How to make what I made at Will Bake for Food

Another great Will Bake for Food is in the books. With a donation total of over $2500 and a wagon full of donated goods, the two Jennys have created another fun community undertaking. From the army of food bloggers that showcased their wares to the throngs of giddy customers, we had a great time and enjoyed being involved with it. Thankfully, all of the festivities were to benefit the noble efforts of the Emergency Feeding Program of Seattle and King Country. And here is how to make the baked goods I brought to the hoedown.

  • Frank’s Granola

I’ve already shared my recipe on how to make my version of granola, so please visit the post. The key takeaway; granola is easy to make and your imagination can create any combination that you like. Feel free to add nuts, dried fruit, candy, or anything else to your mix. The important part is knowing the ratios and not adding too much bulk that it won’t brown. And keep an eye on the granola after 60 minutes; this is the moment where it’ll start turning golden brown, feel free to stir to distribute the granola.

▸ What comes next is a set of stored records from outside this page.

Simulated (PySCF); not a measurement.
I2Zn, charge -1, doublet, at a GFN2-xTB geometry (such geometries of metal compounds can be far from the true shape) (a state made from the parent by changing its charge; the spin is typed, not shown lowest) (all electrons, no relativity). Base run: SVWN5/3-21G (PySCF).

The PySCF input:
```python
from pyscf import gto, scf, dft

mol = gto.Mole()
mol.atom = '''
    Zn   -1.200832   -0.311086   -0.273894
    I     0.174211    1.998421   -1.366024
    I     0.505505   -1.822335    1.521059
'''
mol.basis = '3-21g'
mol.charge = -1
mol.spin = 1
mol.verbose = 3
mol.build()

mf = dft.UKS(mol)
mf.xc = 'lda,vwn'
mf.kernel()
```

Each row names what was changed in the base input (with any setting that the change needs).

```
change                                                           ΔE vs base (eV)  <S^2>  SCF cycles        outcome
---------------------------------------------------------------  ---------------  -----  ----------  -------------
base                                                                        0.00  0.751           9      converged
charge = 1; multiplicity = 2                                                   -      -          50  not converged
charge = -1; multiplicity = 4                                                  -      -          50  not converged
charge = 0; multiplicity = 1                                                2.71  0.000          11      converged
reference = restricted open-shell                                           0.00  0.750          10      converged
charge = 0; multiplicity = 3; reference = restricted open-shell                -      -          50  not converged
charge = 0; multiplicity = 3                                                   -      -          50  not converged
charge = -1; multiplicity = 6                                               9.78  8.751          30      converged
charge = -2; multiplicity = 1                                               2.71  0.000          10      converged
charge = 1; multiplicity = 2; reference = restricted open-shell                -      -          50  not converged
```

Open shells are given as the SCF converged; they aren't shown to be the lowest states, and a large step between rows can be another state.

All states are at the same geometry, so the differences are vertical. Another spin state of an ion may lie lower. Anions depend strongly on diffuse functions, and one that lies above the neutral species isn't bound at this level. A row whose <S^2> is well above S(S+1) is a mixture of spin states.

  • Brown Butter Nordy Bars

Growing up in Seattle, shopping at Nordstrom is a rite of passage. As a kid, the opportunity of having a Nordy Bar from the Nordstrom Cafe was a highlight of these trips. It was a perfectly dense, slightly rich, and delicious sweet treat. A hybrid between a blondie and a cookie, this was one of my favorite things about Nordstrom visits.

A recent twitter chat with some friends brought the Nordy Bar back into my mindshare. Naturally, it was to be made for Will Bake for Food. I did a bit of research and landed on this recipe that seemed close. Wanting to elevate it a bit, I thought of browning the butter to add that distinct nuttiness that brown butter gives.

The Brown Butter Nordy Bars were excellent. But they weren’t exactly a Nordy Bar as I remember it. I think I’ll spend some time researching the Nordy Bar and tweaking the recipe to see if I can create that perfect snack that I had growing up. And maybe start a grassroots campaign to have Nordstrom bring it back. Stay tuned.

  • Compost Cookies

These cookies have been written ad nauseum on the blogosphere and I wanted to include my take on these delicious cookies for Will Bake for Food. Made famous by New York’s Momofuku Milk Bar, the chief baker, Christina Tosi used the notion of clearing out your pantry of various sweets and savory snacks to use in a cookie. It is awesome.

I’ve had the benefit of having the original cookie at the Upper East Side Milk Bar and through their online ordering system. But the recipe for making them at home hasn’t been crystal clear. Before the recipe was released in the Momofuku Milk Bar cookbook, plenty of bloggers offered their take on how to make it. Some were close, but weren’t quite there. Then, the Amateur Gourmet found the recipe on the Live! With Regis and Kelly website, which is oddly random in its own right. So the recipe was available for all. Still, they weren’t quite right; they were close, but they weren’t the perfect compost cookie. I made a few different batches after reading the comments in the Amateur Gourmet posts and noticed that others shared my issue; the cookies ran, the ratios were a bit off, etc.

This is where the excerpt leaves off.